Path: utzoo!attcan!utgpu!jarvis.csri.toronto.edu!cs.utexas.edu!uunet!gistdev!dlp
From: dlp@gistdev.gist.com (Dirk Pellett)
Newsgroups: comp.graphics
Subject: Re: smallest sphere enclosing a set of points
Message-ID: <841@gistdev.gist.com>
Date: 4 Dec 89 22:59:34 GMT
References: <28@ <207400043@s.cs.uiuc.edu> <1989Dec3.190029.4916@utcs.utoronto.ca>
Organization: Global Information Systems Technology Inc., Savoy, IL
Lines: 24
Written 9:18 pm Nov 28, 1989 by rwang@caip.rutgers.edu:
-> find the smallest sphere that encloses a set of given points, in both
-> 2-D and 3-D (or even n-D, if you like).

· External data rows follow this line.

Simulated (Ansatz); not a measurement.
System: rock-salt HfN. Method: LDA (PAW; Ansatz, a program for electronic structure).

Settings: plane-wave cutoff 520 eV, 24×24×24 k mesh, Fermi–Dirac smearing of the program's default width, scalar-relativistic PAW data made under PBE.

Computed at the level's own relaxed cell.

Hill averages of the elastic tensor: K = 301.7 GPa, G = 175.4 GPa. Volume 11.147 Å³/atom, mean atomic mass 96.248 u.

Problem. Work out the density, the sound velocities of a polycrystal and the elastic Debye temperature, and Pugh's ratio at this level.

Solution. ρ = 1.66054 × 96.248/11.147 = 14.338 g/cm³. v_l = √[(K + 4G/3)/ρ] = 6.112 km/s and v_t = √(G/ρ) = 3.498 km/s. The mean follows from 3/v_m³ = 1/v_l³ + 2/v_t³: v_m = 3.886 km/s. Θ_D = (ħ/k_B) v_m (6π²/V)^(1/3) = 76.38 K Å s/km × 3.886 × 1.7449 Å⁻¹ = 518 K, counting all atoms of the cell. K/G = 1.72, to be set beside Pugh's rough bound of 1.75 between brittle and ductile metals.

In article <207400043@s.cs.uiuc.edu> mcooper@s.cs.uiuc.edu writes:
-> a simple minded solution which I think SHOULD work, but would be
-> painstakingly slow and grows exponentially... should wouk for 2D or 3D
-> take set of point and compute distances from every point to every other
-> point. find the two points which are farthest away from one another.
-> 1/2 the distance between them is the diameter of your enclosing
-> circle/sphere. Center your circle/sphere on the halfway point of the
-> line between them. disclaimer- This is simply an intuitve solution
-> that came up. It may or may not have serious flaws. any comments?
Yes. Try that method trying to enclose a simple equalateral triangle.
One of the sides will become the diameter of the sphere, and the other
point will be outside the sphere. Besides being god-awful slow, your
intuitive method fails on the simplest test case.
--
Dirk Pellett uunet!gistdev!dlp dlp@gistdev.gist.com
If it isn't documented, it isn't implemented.
--
Dirk Pellett uunet!gistdev!dlp dlp@gistdev.gist.com
If it isn't documented, it isn't implemented.